One of the most beautiful and characteristic streets in the Città Alta (upper town) is the peaceful Via Arena.
The narrow cobbled street lined with old houses with ornate portals and fresco decorated walls runs from Piazza Santa Maria Maggiore up to the west end of the Città Alta and the Seminario Vescovile. It can be accessed by leaving the church of Santa Maria Maggiore at the south entrance.
On the left side is the high wall encircling the Santa Grata convent with an ornate church entrance. Opposite is the Palazzo della Misericordia Maggiore, which houses a musical institute and the Donizetti museum.
The palazzo, at Number 9 Via Arena, was originally built in the 15th century but was extended and refurbished in the 17th century to become the largest baroque building in Bergamo .
The museum dedicated to Gaetano Donizetti has a unique and fascinating collection of furniture, paintings, books and musical scores.
Donizetti, who was born and died in Bergamo, composed about 70 highly regarded operas in 30 years, making him one of the leading composers of opera in the early part of the 19th century and a major influence on Verdi, Puccini and other Italian composers who came after him.

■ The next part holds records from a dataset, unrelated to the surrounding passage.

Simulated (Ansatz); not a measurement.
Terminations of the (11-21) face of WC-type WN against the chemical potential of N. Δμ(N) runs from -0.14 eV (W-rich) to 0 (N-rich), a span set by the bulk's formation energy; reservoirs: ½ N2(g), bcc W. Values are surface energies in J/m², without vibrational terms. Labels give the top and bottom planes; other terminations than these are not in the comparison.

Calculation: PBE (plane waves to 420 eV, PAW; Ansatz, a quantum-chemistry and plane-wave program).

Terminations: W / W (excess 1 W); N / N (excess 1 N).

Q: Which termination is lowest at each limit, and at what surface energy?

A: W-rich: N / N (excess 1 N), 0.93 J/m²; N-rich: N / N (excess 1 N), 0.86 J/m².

|Donizetti museum entrance in Via Arena|
Visitors are able to see Donizetti’s furniture, including the bed he died in and the chair he used to sit in towards the end of his life when he was living in Palazzo Scotti in Bergamo ’s Città Alta as the guest of a wealthy family. There are also the composer’s piano, portraits, original scores from his operas and his letters on view in display cases as well as a library of books and documents.
To add to the atmosphere as you look round the museum, you will hear occasional snatches of music played by students using the practice rooms of the musical institute, which is also housed in the palace.
The origins of the musical institute go back to the charitable lessons in music provided for orphans early in the 19th century by Simone Mayr, music master at Santa Maria Maggiore, under who Donizetti himself at one time studied
The Donizetti Museum in Via Arena is open from Tuesday to Friday from 9.30 to 13.00 and on Saturday and Sunday from 9.30 to 13.00 and from 14.00 to 17.30. Closed Mondays.